How to Catch a Pompano

avThe first step in targeting a specific species of fish is to figure out what they like. A pompano likes;

• Water temperatures from the mid 70’s to the mid 60’s
• Sandy spots near grass flats
• The beach
• Abundant forage opportunities

Florida pompano like the water temperatures to be between the mid 75 degrees and 65 degrees. This is when they are most actively feeding. If the water temperatures climb to above 80 degrees or down to the low 50’s they can die. One of the keys to finding where these fish are is to find the right water temperatures. They will migrate from north to south and vice versa to find the right water temperatures. They will also migrate from inshore to offshore to find comfortable water temperatures.

A fisherman interested in catching “pomps” inshore should look for sand bars or sandy spots near grass flats or deeper channels. They are sand specialists and like to feed on shrimp, crabs and small fish. They will root around in the sand to find hiding shrimp and crabs to eat which is why sandy spots are the key to finding these fish inshore.

Most fishermen catch “pomps” off of the beach. These fish can be found chasing their favorite prey item the mole crab a.k.a. sand flea. The mole crabs can be found buried in the beach sand just within the upper wave line. They stay buried until a wave passes over them and they deploy their plankton catching claws to feed themselves. This is why fishermen can catch these fish within feet of where they are standing if the sand fleas are prevalent.

They key to finding most predatory fish is to find their food sources. An abundance of sand fleas in the surf or shrimp in the grass flats or schools of small fish can often signal the presence of schools of pompano. A fisherman should use whatever lure most closely matches what they are feeding on.

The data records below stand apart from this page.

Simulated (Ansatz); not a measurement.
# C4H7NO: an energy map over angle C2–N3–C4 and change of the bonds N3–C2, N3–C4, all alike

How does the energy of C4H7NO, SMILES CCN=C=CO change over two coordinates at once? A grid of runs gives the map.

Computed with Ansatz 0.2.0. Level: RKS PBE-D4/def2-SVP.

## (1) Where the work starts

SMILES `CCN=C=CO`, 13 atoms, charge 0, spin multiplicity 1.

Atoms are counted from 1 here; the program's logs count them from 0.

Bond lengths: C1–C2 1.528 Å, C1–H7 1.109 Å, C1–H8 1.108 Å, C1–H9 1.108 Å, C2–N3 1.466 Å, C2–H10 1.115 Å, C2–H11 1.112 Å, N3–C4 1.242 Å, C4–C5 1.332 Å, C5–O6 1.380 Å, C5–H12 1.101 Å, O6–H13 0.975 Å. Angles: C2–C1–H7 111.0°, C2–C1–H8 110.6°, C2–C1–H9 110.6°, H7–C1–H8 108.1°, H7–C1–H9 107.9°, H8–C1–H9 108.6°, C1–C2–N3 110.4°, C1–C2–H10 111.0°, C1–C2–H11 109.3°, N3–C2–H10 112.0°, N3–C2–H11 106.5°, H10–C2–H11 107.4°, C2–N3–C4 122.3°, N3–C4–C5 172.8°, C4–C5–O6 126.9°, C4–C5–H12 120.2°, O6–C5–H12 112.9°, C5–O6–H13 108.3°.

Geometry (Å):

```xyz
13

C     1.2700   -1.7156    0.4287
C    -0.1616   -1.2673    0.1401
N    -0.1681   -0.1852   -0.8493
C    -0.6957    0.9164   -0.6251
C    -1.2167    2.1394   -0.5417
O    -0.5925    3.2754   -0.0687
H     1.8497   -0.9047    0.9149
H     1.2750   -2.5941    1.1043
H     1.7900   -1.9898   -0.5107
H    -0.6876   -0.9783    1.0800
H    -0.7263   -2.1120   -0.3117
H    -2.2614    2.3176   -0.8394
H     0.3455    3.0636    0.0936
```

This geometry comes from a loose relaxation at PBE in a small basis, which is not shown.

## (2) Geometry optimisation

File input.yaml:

The 3 best lures to catch a pompano depends upon the angler but this fisherman prefers;

• Scented baits
• White paddle tail swim baits
• Orange or pink feathers

The pompano has a much evolved olfactory system. This means that the more odor molecules your bait has, it will have a higher probability of being found. There are many different brands or scented baits on the market today. My favorite is a white, scented, artificial 3 inch plastic shrimp lure.

A white shad swim bait with a paddle tail coupled with a red jig head can be a deadly combination for unwitting “pomps”. When they are targeting small bait fish anglers should match the hatch and fish with similar looking lures.

The third type of lure is the feather jig. These fish like pink and orange colors for some reason. Maybe because it mimics the colors of the shrimp and crabs that they prey upon. When these fish are running inshore, fishermen will be shoulder to shoulder vertical jigging for these delicious fish from bridges.